In place between 1942 and 1965, the bracero [meaning "strong arm"] program allowed millions of Mexican men to come to work in the US on short term labor contracts. Many of these workers eventually settled and brought families to the US or married locals. The migration began as a joint effort between the governments of Mexico and the United States to ease the manpower shortage created by World War II, recruiting more than 4.9 million Mexican workers to work on US farms. Agriculture was the largest employer of bracero labor; in agriculture, bracero labor was frequently, substantially, but unevenly, supplemented by undocumented migrant labor from Mexico. California was the largest employer of bracero and undocumented labor. The bracero system marked a significant transformation of labor relations in agriculture California, which previously had relied on far less systematized labor market dynamics.

After the war, as "locals," American citizens and legal immigrants, returned from the military or defense industries, they sought the agricultural jobs they had held before the war. A conflict arose between the economic interests of agri-business and the civil rights and treatment of farm workers. Farm workers had not been covered by the 1935 National Labor Relations Act, which provided industrial workers the right to form unions and enter into collective bargaining. Nor were farm workers covered under the 1939 Fair Labor Standards Act establishing a minimum hourly wage and maximum hours of work per week. Consequently, farm workers, who performed the most difficult work, worked the longest hours and received the lowest pay. They had no union to represent them or protect them from unscrupulous employers or corrupt labor contractors. Although Public Law 78, which had implemented the bracero program, clearly stated that "locals" had to be hired before Mexican nationals, grower associations, labor contractors and individual farmers found various ways to circumvent the law.

There were points of contention between the 2 countries: 1) in opposition to Mexico's policy of placing recruitment centers in the interior of the country, US policy called for placing the centers near the border, to reduce transportation costs; 2) Texas, which received no braceros because of racial discrimination, relied upon illegal aliens for manual labor; 3) Texas flagrantly violated a 1948 agreement when the Border Patrol welcomed aliens across the river despite Mexican officials' threats to close the border; 4) legal braceros were confronted with competition from illegals who were willing to work for a lower wage.

Dire needs of these migrants, and their willingness to work for wages scorned by native Americans, made them an attractive labor pool for southwestern and western agriculture. The unorganized drift of bracero labor became a vast administered migration that unfortunately also gave rise to many problems. It led to corruption and to the exploitation of human beings on both sides of the border. Congressional attempts to end the program came under pressure from American employers and the Mexican government to extend it for additional periods of time.
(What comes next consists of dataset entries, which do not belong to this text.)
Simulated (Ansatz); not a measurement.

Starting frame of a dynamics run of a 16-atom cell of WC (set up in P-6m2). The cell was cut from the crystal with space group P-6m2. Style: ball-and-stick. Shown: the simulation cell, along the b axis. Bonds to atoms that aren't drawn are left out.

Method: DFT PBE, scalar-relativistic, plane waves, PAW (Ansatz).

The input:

In 1954, the Border patrol physically helped aliens across the border, while Mexican policy were physically restraining them. With the conclusion of a new Bracero agreement in March 1954, illegal aliens were no longer needed, so more than 1 million were apprehended and deported to Mexico's interior.

In 1958, the Community Service Organization (CSO), founded by Fred Ross, Sr., sent César Chávez to Oxnard, California to organize the Mexican American community ("la colonia"), and to work with the United Packinghouse Workers of American (UPWA.). Through community based organizing, César Chávez was to lay the groundwork for a farm workers union.

While the Bracero program succeeded in expanding the farm labor supply, it resulted in depressed wages in the Southwest and was eventually dissolved. In 1964, under mounting domestic pressure, Congress repealed the federal authority for the Bracero program. The termination of the Bracero Program gave new impetus to illegal trafficking and the number of illegals apprehended began to increase steadily in 1965. The migration flow after 1964 was influenced by the following socioeconomic conditions in Mexico: 1) unemployment, 2) very large disparities in income distribution, 3) a discrimination of the rural sector in favor of the urban in the allocation of government funds, and 4) a dependency on foreign capital and technology. Also, it was cheap labor for the US.

Rather than halting the influx of migrants from south of the border, the legislation simply drove illegal immigration to unprecedented covert levels. In the three years after the termination of the legal apparatus for Mexican labor entry, the number of apprehensions of undocumented persons more than doubled along the Southwest border from 40,020 in 1964 to 96,641 in 1968. Throughout the 1970s and into the 1980s the number of apprehensions in the Southwest made by the Border Patrol increased yearly almost without exception.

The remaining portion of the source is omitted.